Album Review: Ferocious Dog – “Fake News And Propaganda”
Now on their fourth album, the obvious touchstones for London folk-punks Ferocious Dog are the Pogues, the Levellers and the Men They Couldn’t Hang. It’s a genre which seems to get a shot in the arm every few years or so – some of you may remember the very similar and under-rated Roughneck Riot from a few years back, and Ferocious Dog have certainly been getting a few positive column inches in the last couple of years, and have landed support slots with the likes of the Wildhearts and the aforementioned Levellers.
Overall, “Fake News And Propaganda” is a decent album – as well as the typical folk-punk influences referred to, you’ll hear echoes of Billy Bragg and Frank Turner’s politically-aware take on the genre in here as well. Opener Cry of the Celt and Traitor’s Gate read like a history lesson on the persecution of those in centuries gone by, before the title track brings us back to the present with a well-aimed swipe at both internet based hatemongers and the gutter press as a whole.

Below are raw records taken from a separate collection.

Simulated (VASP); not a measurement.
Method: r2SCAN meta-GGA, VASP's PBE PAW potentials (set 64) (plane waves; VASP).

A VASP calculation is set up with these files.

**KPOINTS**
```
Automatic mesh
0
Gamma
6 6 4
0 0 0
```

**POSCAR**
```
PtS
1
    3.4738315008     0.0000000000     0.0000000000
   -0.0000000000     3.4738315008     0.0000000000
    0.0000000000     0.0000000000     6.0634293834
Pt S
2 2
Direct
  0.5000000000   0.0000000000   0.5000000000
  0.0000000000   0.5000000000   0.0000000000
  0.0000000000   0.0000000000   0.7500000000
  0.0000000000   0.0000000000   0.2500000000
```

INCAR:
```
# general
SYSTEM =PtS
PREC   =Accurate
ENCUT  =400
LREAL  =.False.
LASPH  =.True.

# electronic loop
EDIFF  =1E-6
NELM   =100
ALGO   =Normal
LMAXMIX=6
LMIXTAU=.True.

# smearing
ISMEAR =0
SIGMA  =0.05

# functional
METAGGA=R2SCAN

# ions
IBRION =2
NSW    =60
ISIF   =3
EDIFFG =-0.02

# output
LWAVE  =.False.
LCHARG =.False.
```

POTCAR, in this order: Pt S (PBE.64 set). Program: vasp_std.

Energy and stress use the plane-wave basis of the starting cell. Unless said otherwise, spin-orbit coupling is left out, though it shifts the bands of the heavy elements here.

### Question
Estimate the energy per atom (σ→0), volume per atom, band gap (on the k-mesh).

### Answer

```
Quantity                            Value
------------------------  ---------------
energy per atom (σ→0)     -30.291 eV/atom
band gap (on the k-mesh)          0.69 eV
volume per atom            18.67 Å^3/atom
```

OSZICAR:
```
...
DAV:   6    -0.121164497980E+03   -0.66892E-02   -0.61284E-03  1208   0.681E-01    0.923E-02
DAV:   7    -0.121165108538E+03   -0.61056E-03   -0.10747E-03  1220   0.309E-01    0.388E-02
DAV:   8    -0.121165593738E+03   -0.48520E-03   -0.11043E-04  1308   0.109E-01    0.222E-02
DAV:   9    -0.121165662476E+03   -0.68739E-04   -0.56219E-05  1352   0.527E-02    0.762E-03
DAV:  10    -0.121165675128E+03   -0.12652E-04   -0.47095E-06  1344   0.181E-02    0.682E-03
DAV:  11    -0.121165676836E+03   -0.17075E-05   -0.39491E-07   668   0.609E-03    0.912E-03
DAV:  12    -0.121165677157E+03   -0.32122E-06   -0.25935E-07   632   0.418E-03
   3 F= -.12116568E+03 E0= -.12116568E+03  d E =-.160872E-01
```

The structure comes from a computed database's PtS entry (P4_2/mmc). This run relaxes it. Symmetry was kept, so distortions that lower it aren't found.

The only slight issue I have with this album is it’s a little bit sedate at times, especially compared with Roughneck Riot’s two efforts a couple of years back which had a real seething anger barrelling them along. You’re in no doubt from the lyrics of songs like the mournful Justice For 96 (about the Hillsborough disaster) and the urban decay lament that is The Landscape Artist that Ferocious Dog are definitely a band with plenty of anger and a message to get across, but I just wish they’d do it with a little bit more urgency. It’s only on the frenetic Up All Night and the MacGowan-indebted Bedlam Boys that they really up the pace, although it has to be said that the latter is a much stronger cut than the former.
Don’t let that put you off though – if you’re willing to accept that this is a mainly mid-paced album then it’s definitely a worthwhile listen. Put it this way, if it were a Levellers album you’d happily peg it as their best since Zeitgeist (and yes I know the competition there isn’t exactly fierce, but hey…).
If you can ignore the fact that this is generally quite a sedate affair, then "Fake News And Propaganda" isn't a bad effort at all. Ferocious Dog are clearly a band with plenty to say and a decent knack with a tune. If they can turn a bit more of that anger into energy to propel these songs along then there's every reason to suggest they could come up with a genuinely good album - unfortunately, this isn't quite it. But it's almost there.